Overland to Nunavut

I’m not that keen on being hauled to a destination by plane or by boat; I prefer to get there on my own, either by driving or by walking. As for visiting the territory of Nunavut, boats and planes are, very nearly, the only options.

Nunavut is Canada’s newest and largest territory, created April 1, 1999 from the eastern and northern portions of the Northwest Territories. It is a gigantic and sparsely populated wilderness, and there are no roads leading to Nunavut from the rest of North America.

The boundaries of Canada’s provinces and territories have undergone many changes since 1867; don’t be surprised if these adjustments continue. For reasons unclear (as noted in this article), Quebec’s territory stops at the shoreline. All of the islands in James Bay and Hudson Bay—even those within throwing distance—belong to Nunavut.

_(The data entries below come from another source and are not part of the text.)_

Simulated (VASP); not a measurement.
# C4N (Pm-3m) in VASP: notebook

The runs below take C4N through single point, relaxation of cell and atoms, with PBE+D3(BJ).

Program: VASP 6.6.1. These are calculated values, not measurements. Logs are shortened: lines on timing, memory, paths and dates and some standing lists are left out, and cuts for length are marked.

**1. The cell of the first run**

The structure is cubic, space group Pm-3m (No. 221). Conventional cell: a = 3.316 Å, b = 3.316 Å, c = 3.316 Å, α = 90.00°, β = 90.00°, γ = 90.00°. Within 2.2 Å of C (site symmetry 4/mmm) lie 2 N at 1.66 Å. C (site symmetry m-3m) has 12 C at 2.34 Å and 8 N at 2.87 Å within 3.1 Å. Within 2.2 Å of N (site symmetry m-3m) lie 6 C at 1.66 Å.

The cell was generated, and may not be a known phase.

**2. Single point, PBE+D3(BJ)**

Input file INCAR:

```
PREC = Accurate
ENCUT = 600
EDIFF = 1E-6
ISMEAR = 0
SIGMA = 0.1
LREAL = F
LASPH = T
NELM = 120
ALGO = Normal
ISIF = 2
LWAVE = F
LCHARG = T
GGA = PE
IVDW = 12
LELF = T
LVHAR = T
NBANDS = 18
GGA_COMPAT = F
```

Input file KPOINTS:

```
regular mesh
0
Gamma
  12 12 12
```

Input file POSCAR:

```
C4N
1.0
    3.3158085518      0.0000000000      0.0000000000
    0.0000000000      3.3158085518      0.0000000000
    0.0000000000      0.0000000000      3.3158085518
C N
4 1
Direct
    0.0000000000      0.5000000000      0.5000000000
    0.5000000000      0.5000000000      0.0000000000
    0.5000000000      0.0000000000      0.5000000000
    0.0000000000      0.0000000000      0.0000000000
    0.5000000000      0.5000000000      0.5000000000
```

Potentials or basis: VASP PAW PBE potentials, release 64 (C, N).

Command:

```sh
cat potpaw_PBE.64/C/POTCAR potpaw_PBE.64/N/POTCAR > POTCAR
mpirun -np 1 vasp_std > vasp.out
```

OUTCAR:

However, there are several spots along these northern shores where Nunavut and Quebec share short land borders. These exist in certain places where land sits below the high tide line…even though that land may appear to be dry and verdant. Edward Bearskin, the Tourism Coordinator in Chisasibi, informed me that there is one such area west of town, just north of the end of the James Bay Road…

I was quite happy to learn about this location, as I would no longer need to charter a boat to one of the nearby islands in order to visit Nunavut. Edward told me that there are no trails leading into this acreage, no signage marking the boundary…just raw coastal wilderness. Fine with me; it would add a little pioneering spirit to the hike as I forged my own trail.

Of course, the car would have to stay behind in Quebec. After coming so close, it seemed only fair to carry a photo of the Pontiac into Nunavut, just to complete its journey.

(Ocean in View: Below, the Pontiac’s first look at northern seawater. We reached the shore of James Bay after driving all 434 miles (699 km) of Route de la Baie-James. This is as near to Nunavut as the Pontiac will ever be, parked just above the territorial boundary of the high tide line.)

Stepping off the road and into the wild, I worked my way northward. Though not a long hike in terms of distance, it was no easy stroll; the brush was often tall, tangled and quite dense, sometimes hiding deep holes. I made several detours, and occasionally had to crawl under some of these thick shrubs. Other areas consisted of soft, wet muskeg. By the time I had reached the open air again, I had a few cuts and scrapes, and two very soggy boots.

After walking across a low, marshy area, I was standing on broad slabs of granite surrounded by shorter brush, and I could see the waters of James Bay. It appeared that I had reached my destination…

The GPS locator on my phone told me that I had indeed crossed the “border.” Welcome to Nunavut…

(Phone screenshot, captured 1309 EDT, September 16, 2019.)

From there, I continued walking northward to the shore, where I spent some time playing on the large, colorful rocks awash in the calm sea. I also enjoyed a sip of Nunavut’s cool, clear water (yeah, yeah…it was fine; so many rivers empty into James Bay that its salinity is very low).

(Give a Hoot: This card was not left on the stone; it’s back in my wallet.)

Not exactly a proper visit to Nunavut, but it will do for now. I expect to return someday, as there’s enough wild beauty up there to get me on an airplane; Baffin Island and Ellesmere Island are on my list.